We can place the remaining 1-element set on our final cycle \(C_m\) into m different points, but the m different sets we can get this way are obviously just rotations of each other. In other words, their placement pattern is the same for every possible choice. Now observe that our removal process was completely deterministic, thus so is also its reversed process. This means that if at every step we make a note of how many elements were removed between two \(U_i\)-consecutive elements of the current \(U_i\) on \(C_{n_i}\) (these are simply the numbers \(q_i-1\)) to obtain the shorter cycle \(C_{n_{i+1}}\) and \(U_{i+1}=[n_{i+1}]{\setminus } U_i\), then getting back \(U_i\) on \(C_{n_i}\) from \(U_{i+1}\) is also determined. It simply means that we should put back the appropriate number of removed elements between any pair of \(U_i\)-consecutive elements of \(U_i\) on \(C_{n_{i+1}}\). (This is also illustrated on Fig. 2 if we follow the three pictures from right to left.)

The foregoing implies that if the placement pattern of \(U_{i+1}\) is uniquely determined, then so is the placement pattern of \(U_i\). As we have seen the placement pattern of our final 1-element set \(U_h\) is uniquely determined, thus the placement pattern of U itself on the original \(C_n\) is also uniquely determined. This proves the first statement in the Lemma and implies \(|V(Q(n,k))|\le n\).

We still have to prove the two statements in the last sentence of the Lemma, that is that \(\gcd (n,k)=1\) also implies \(|V(Q(n,k))|= n\) from which vertex-transitivity follows also for the other cases via Proposition 6.

If U is well-spread, then so is \(f_i(U)\), so the latter is also a vertex of Q(n, k). Let t be the smallest positive integer i for which \(f_i(U)=U\) for some vertex \(U\in V(Q(n,k))\). Since we have \(t\le n\), it is enough to prove that if \(gcd(n,k)=1\), then t cannot be smaller than n. Thus we assume \(gcd(n,k)=1\) and first we show that t is a divisor of n. Indeed, let \(n=\ell t+r\), where \(r<t\). Then for some vertex U we have \(f_{\ell t}(U)=U\) and \(f_r(U)=f_r(f_{\ell t}(U))=f_n(U)=U\) implying \(r=0\) by the minimality of t. Thus t divides n.

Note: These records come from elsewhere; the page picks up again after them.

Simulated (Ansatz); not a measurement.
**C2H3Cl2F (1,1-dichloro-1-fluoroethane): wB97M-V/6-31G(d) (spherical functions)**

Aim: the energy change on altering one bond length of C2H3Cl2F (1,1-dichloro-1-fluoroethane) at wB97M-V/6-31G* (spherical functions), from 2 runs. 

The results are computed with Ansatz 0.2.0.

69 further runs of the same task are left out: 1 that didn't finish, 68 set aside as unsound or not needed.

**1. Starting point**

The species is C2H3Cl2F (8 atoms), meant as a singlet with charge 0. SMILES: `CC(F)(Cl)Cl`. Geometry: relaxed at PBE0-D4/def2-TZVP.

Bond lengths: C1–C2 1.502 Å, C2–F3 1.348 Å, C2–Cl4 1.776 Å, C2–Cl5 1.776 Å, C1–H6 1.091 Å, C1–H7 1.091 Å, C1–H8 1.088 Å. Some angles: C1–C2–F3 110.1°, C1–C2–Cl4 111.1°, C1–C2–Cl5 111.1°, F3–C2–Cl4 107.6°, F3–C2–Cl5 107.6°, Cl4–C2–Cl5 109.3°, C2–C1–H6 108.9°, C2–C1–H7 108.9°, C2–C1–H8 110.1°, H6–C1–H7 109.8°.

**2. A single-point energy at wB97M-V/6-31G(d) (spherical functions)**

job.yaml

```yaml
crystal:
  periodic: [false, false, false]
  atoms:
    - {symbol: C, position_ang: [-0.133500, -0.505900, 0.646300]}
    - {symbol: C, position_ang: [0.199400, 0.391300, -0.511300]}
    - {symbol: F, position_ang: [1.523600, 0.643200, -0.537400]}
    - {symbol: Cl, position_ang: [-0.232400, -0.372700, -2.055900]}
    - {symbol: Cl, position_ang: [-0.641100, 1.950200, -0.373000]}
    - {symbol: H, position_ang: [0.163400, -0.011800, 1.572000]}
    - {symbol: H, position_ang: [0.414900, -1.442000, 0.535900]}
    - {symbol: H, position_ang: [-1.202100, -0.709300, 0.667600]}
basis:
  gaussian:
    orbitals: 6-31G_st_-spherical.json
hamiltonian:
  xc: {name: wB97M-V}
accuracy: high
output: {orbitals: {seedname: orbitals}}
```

Now we show that \(\ell =\frac{n}{t}\) also divides k. Assume \(f_t(u_1)=u_s\). Then we must have \(f_t(u_i)=u_{i+s-1}\) for every \(i\in \{1,\dots ,k\}\) (addition in the indices intended modulo k with k identified to 0) otherwise we could not have \(f_t(U)=U\). Therefore \(u_1=f_n(u_1)=f_{\ell t}(u_1)=u_{1+\ell (s-1)}\) showing \(\ell (s-1)=k\) meaning that \(\ell \) divides k. (Here we used that \(f_n\) “winds around” \(C_n\) exactly once.) Since \(\ell \) also divides n, it should be 1, therefore \(t=n\). \(\square \)

Fig. 2

The process in the proof of Lemma 10 performed for \(n=14, k=5\). In the first picture we see the defining cycle \(C_{14}\) where the elements of a well-spread 5-subset U are illustrated by empty circles. The second picture shows the situation after removing one of the one or two elements we have between any pair of U-consecutive elements of U. This results in the cycle \(C_9\) of the second picture where the empty circles still denote the elements of U, while the elements of \(U_1=[9]{\setminus } U\) are shown by the remaining 4 black dots. Then we remove one element of the original set U from between any pair of \(U_1\)-consecutive elements of \(U_1\) to obtain the third picture with \(C_{n_2}=C_5\) and the 1-element set \(U_2\)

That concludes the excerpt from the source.